Moreover, you can assemble e-forms into a questionnaire that can very easily be re-used in other project, letting you create a libray of standard user interactions.
So, even for manual data entry, you can benefit from a formal level of data validation and formating. This easy to deploy approach gets you all the benefits of structured data entry while greatly minimizing trivial errors.
Requirement and Testcase numbering schemes once was a crucial traceability issue, especially with older tools (spreadsheets, custom or in-house systems) that did not offer real referential integrity. Requirement numbers and Testcase numbers were then used to synchronize complete teams and so they had to be unique, consistent and revision controlled.
Since Integrator has complete referential integrity (who did what, when and why), the actual naming convention for Requirements and Testcases is less of a critical point. The point is, by looking at the latest data from the web interface, it is clear what is connected together.
In fact, we offer automatic renumbering so that you can line-up Requirements and Testcases in the order they would appear in a spec, which is much more convenient as the requirement base grows. We also found that it is a simple solution that simplifies the incorporation of requirements from various sources that would naturally produce various numbering schemes. You just pick the one you like and adapt as you discover better solutions. Everybody stays on the same page all the time.
We usually like a short mnemonic with a counter. For example R_ELECTR_xxxx would generate electrical requirements from 0000 to 9999. For folks who absolutely want a specific revision identification directly in a requirement, something like R_ELECTR_xxxx.yy would do the trick.
Again, the point is if you later change your mind, it is easy to renumber everything and still keep everybody using the right information.
Requirements are largely taken from reference text in specification documents selected for a project.
So, Integrator let's you highlight official text in the pdf version of your specification and will keep this highlighted text as a reference throughout your project.
Two important benefits emerge from this approach:
- You can comfortably highlight requirements directly in the specification document, right from within Acrobat(™) Standard*.

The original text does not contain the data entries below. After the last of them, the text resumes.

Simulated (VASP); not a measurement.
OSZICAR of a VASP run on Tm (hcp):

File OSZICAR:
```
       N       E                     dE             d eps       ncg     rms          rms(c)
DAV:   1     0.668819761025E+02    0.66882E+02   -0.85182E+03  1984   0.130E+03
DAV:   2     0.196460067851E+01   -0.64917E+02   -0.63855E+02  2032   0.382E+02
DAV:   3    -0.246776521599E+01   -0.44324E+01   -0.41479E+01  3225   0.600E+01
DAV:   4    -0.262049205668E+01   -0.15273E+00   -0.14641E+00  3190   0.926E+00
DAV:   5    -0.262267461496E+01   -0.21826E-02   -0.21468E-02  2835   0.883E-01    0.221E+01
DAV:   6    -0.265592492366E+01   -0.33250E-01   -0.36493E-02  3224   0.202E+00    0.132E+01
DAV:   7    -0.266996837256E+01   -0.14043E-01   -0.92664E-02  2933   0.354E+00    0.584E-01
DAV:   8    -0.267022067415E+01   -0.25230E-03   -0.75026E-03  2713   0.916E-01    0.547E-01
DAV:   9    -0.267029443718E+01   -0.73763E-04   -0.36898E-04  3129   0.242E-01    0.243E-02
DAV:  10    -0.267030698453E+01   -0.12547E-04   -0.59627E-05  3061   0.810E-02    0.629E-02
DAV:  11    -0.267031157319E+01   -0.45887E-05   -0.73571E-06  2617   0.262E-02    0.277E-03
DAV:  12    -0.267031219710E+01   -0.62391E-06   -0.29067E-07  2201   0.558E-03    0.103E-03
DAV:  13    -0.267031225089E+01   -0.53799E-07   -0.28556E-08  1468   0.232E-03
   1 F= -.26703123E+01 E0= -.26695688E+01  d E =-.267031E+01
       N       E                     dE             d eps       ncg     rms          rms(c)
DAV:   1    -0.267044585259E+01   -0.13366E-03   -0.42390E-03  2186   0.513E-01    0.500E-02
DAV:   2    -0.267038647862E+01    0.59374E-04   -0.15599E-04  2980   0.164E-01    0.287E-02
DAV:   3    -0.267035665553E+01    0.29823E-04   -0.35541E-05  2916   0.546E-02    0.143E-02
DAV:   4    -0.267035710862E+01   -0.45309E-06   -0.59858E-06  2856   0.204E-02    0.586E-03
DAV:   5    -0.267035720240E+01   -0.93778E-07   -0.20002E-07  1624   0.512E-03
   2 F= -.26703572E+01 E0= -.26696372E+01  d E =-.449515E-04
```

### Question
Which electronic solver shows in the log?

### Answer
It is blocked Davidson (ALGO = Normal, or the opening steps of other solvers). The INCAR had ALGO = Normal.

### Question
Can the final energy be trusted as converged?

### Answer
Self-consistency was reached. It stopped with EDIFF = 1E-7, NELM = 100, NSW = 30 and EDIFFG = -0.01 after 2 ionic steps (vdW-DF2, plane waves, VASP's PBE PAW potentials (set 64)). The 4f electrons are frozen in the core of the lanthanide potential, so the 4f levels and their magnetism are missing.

- Since the highlighted portion of the specification remains active, we can keep the color of the highlight synchronized ith the status of the requirement: your specification will be painted in the color of the status of your project for instant visual feedback!
*Adobe Acrobat, Acrobat Standard are trademarks of Adobe.
In a nutshell, an auditor wants to assess if you said what you did and if you did what you said.
Well, it might be a bit more complex in certain situations, but it mostly boils down to this for the majority of times. Of course, each audit situation requires analysis and preparation, and far from us the intent of taking this subject lightly.
So, since Integrator is a requirement driven testing framework, we suggest you put the audit section of your certification right into your project, highlighting each audit requirement as if it was like any other requirement of your project (because it is exactly the case, after all!). You can use tags to label these requirements with something like "Certification", "AuditReq" or the like.
From that point, you have a clear checklist of things to perform to get certified which is impossible to miss and you have a great section to print or show to an auditor. Moreover, you can record your intent for each of these audit requirements.
On top of that, by using Integrator for the project, you will have collected:
- A definition of the project (using the description fields: what does it apply to, how long is it expected to take, who works on this, what is the desired outcome, who are the end customers).
- A list of all the reference documents you have used (the specifications with their provenance and versions used).
- A list of all the requirements you anotated directly in the spec with the reference text.
- A list of all the reference text that you explicitely will not test (ie: table of content, annex).
- A list of all the test cases you developed to prove all the requirements.
- A list of any derogation you might have put in place.
- A complete set of test results, with the configurations used (serial numbers, versions of everything).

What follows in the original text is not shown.